Skip to content
New issue

Have a question about this project? Sign up for a free GitHub account to open an issue and contact its maintainers and the community.

By clicking “Sign up for GitHub”, you agree to our terms of service and privacy statement. We’ll occasionally send you account related emails.

Already on GitHub? Sign in to your account

[202405][dualtor] Orchagent is going down during switchover #3298

Open
vkjammala-arista opened this issue Sep 24, 2024 · 3 comments
Open

[202405][dualtor] Orchagent is going down during switchover #3298

vkjammala-arista opened this issue Sep 24, 2024 · 3 comments
Assignees

Comments

@vkjammala-arista
Copy link

vkjammala-arista commented Sep 24, 2024

Description

When performing a switchover (say active to standby or viceversa), we are observing orchagent process going down and thus leaving mux status in inconsistent state.
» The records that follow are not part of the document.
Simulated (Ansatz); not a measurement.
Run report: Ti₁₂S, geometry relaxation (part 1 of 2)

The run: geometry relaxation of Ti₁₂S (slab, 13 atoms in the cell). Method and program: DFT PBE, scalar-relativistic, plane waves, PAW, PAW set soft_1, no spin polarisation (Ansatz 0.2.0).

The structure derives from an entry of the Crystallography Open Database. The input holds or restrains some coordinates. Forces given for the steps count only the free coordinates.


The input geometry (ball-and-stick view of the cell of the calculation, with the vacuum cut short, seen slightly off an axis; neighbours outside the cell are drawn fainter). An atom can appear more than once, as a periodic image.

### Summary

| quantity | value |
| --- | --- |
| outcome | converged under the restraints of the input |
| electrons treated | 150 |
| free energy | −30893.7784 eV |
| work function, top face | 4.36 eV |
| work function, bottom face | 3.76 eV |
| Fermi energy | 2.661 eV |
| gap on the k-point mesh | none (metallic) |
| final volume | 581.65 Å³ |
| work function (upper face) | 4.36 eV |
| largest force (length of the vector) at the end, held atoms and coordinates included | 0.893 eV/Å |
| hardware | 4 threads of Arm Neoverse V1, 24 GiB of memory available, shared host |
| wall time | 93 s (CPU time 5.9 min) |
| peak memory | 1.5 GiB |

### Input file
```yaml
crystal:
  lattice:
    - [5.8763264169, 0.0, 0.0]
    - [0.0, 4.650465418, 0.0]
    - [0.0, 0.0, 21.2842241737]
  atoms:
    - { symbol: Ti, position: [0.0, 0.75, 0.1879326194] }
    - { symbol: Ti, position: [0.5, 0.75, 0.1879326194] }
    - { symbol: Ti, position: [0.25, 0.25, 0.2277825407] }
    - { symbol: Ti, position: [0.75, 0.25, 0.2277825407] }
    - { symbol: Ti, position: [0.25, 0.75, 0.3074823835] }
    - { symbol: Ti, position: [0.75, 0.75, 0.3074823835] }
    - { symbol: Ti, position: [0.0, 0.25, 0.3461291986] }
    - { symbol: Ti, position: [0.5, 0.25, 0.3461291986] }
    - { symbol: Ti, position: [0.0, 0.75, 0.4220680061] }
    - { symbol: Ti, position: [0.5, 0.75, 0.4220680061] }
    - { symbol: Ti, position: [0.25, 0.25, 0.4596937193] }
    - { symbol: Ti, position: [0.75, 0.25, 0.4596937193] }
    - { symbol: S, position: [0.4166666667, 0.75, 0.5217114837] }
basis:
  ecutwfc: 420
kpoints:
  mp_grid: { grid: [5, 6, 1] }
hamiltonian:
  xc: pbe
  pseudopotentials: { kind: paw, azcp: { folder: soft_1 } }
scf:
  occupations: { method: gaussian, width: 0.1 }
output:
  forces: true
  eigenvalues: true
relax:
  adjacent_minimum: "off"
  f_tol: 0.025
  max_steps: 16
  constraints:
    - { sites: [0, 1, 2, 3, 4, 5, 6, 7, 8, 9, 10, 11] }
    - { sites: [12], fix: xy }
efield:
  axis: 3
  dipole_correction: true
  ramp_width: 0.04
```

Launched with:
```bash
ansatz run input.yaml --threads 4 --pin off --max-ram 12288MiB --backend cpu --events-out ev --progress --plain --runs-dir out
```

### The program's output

Based on the observations from debug logs, we thought using bulker for programming the routes/neighbors (introduced by PR: #3148) is the problem and confirmed the same by running the tests after reverting the PR changes.

Steps to reproduce the issue:

  1. Run any sonic-mgmt test (Ex: tests/dualtor_io/test_link_failure.py) performing switchover (say using toggle_all_simulator_ports_to_rand_selected_tor or similar fixture which performs switchover during test setup).

Describe the results you received:

  1. Tests will fail with Failed to toggle all ports to <tor_device> from mux simulator as mux status will be left in inconsistent state.
    def _toggle_all_simulator_ports_to_target_dut(target_dut_hostname, duthosts, mux_server_url, tbinfo):
        """Helper function to toggle all ports to active on the target DUT."""
        ...
        if not is_toggle_done and \
                not utilities.wait_until(120, 10, 0, _check_toggle_done, duthosts, target_dut_hostname, probe=True):
&gt;           pytest_assert(False, "Failed to toggle all ports to {} from mux simulator".format(target_dut_hostname))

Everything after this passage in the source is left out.